Page MenuHomePhabricator

[Request] Analyzing the roll-out of temp accounts on major pilots as it impacts anti-abuse work
Closed, ResolvedPublic

Description

Please provide all the following information:

  • Context. Provide a short paragraph with some background context for your request, please include links to relevant material.

Temporary accounts are a paradigm shift for anonymous editing. We have some insights from rollout to small wikis, but in June/July we are rolling out to large wikis. After the rollout, we want to understand 1) impact on anti-abuse workflows, to understand if there are improvements we should make to tooling or features we need to introduce 2) ways that temporary accounts are being used for abuse, so we can understand if there are software based solutions to mitigate this abuse.

We also want to understand how IP reveal right is manually granted and how it is used across various user groups, considering also the potential that this right may be abused by those who have access.

  • Description. What is your request about?

Analyzing patterns in abuse related to temporary accounts to figure out where we need improvements in tooling to support communities.

  • Expected Deliverable. What is the ideal outcome or result of your request?

An analysis of abuse related to temporary accounts that points to specific software interventions that will reduce the burden of anti-abuse efforts on communities. Collection of comments or case studies where temporary accounts have impacted anti-abuse efforts.

  • Estimated Effort. Please provide an estimate of the amount of work needed to complete this task, if known.
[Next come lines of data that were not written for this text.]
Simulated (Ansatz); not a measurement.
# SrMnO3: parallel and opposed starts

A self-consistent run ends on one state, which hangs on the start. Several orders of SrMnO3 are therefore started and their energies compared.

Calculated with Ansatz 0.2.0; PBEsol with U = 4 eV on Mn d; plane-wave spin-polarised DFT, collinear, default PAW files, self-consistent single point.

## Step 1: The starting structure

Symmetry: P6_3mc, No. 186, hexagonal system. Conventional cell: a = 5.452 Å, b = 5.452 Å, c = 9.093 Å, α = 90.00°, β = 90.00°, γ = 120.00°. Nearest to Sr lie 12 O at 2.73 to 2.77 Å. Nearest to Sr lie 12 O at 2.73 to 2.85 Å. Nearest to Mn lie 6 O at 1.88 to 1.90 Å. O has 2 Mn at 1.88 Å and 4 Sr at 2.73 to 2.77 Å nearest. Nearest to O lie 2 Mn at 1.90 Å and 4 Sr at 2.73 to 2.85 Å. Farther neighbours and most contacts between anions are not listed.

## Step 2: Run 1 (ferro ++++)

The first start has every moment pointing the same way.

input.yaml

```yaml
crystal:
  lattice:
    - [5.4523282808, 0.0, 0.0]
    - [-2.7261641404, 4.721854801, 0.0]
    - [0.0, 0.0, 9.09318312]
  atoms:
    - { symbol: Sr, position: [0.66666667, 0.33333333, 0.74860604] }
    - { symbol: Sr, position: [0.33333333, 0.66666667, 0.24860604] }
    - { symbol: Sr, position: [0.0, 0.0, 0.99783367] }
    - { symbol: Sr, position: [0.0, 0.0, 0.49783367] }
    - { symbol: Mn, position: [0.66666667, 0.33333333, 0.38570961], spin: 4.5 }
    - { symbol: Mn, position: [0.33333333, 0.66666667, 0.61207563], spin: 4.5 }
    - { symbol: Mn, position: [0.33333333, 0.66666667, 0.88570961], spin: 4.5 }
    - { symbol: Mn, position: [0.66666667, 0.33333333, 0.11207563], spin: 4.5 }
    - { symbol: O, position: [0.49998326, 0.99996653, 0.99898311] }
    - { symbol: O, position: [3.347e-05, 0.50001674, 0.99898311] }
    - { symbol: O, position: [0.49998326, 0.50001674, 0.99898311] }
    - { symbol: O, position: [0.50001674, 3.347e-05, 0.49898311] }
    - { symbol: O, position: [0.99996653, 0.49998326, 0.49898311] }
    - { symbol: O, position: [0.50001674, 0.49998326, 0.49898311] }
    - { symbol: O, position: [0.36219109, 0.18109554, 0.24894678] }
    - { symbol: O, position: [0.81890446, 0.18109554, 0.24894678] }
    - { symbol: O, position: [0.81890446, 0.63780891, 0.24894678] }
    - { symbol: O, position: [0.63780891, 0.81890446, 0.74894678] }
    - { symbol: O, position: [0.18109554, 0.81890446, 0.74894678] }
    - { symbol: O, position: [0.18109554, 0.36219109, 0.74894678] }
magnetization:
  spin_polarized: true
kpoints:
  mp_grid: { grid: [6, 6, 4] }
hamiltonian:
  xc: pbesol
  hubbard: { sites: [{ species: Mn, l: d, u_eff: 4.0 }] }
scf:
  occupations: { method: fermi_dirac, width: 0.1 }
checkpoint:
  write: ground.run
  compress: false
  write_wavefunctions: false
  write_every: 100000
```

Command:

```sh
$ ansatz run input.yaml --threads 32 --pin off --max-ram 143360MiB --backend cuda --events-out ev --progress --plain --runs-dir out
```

Estimated 4 week analysis effort. This work should start after enough time has passed since roll-out of temporary accounts T340001 (roll-out begins in mid-June), in order to collect enough data for analysis. Ideally this should be finished by end of Q1, before further roll-out of temporary accounts.

  • Priority Please indicate a priority of your task and a small description of what it would unlock for you. We ask you to leave this task as “needs triage” since your request will go through a Backlog refinement process where our team will prioritize the work.

I need this task resolved in:

  • 1 month.
  • 3 months.
  • 6 months.
  • Whenever you get to it :-)
  • Other. Do you have any other questions or comments ?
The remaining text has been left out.